That’s the finding of a new scientific study, which concluded that China’s notoriously suffocating air pollution is now drifting over the Pacific Ocean and affecting the Western US.
Yet the study, published this week in the Proceedings of the National Academy of Sciences, also explained that China’s increased emissions are a by-product of the outsourcing of US manufacturing, and that the imported smog is therefore part of a “boomerang effect”.
According to the paper, pollution caused by China’s manufacturing for export contributes as much as 12 to 24 per cent of daily sulphate levels in the Western US. LA’s smog has decreased dramatically in recent decades, but the study found that, thanks to Chinese emissions, the City of Angels now experiences at least one extra day of smog per year that exceeds federal health standards.
Westerlies carry airborne chemicals such as sulphur dioxide, carbon monoxide and black carbon across the Pacific in just a few days.
The study is the first to consider the impact of global consumption on pollution levels, and it found that the movement of manufacturing industry from the US to China was of net benefit to American public health: though the Western US has suffered a slight decrease in air quality, the region’s population is far less dense than the East – where the air is now significantly cleaner.
The study was written by a group of nine scientists from China, the US and the UK who analysed data from 2006, finding that approximately 20 per cent of Chinese pollution is the product of manufacture for export. According to the paper: “Rising emissions produced in China are a key reason global emissions of air pollutants have remained at a high level during 2000–2009 even as emissions produced in the United States, Europe and Japan have decreased.

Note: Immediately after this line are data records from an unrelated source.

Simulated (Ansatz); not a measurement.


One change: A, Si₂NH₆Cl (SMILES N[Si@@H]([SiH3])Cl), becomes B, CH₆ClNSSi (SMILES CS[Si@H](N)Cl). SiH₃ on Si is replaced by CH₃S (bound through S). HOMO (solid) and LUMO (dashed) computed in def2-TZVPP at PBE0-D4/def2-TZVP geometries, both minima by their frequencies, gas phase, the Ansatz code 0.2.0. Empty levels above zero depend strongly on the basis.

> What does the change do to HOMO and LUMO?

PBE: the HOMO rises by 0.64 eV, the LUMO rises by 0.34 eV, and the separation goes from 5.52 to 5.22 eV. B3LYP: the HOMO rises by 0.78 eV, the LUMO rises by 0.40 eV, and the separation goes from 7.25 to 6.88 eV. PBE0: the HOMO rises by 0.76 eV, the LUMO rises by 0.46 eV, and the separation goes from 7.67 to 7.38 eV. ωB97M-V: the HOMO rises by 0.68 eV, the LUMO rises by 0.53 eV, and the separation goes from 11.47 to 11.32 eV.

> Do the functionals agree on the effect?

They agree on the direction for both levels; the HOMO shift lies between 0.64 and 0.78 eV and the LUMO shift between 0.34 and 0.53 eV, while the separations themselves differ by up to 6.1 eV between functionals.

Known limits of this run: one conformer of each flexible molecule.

Outsourcing production to China does not always relieve consumers in the United States – or, for that matter, many countries in the northern hemisphere – from the environmental impacts of air pollution.”
China’s production of goods for export expanded by almost 400 per cent between 2000 and 2007. The boom has brought choking smog to Chinese cities, even as it brought cheaper electronics to Western consumers. Last year, the Proceedings of the National Academy of Sciences published research that suggested air pollution had caused a drop in life expectancy in northern China.
Though scientists are concerned by the impact of China’s emissions on global air pollution, most of LA’s smog is still the result of local emissions from vehicles and industry.
Steve Davis, one of the report’s co-authors and an Earth system scientist at the University of California, Irvine, told the Los Angeles Times he hoped the study would show the US and other governments that global emissions are a global responsibility. “We need to move beyond placing blame for who’s creating these emissions and realise that we all have a common interest in reducing the pollution,” he said.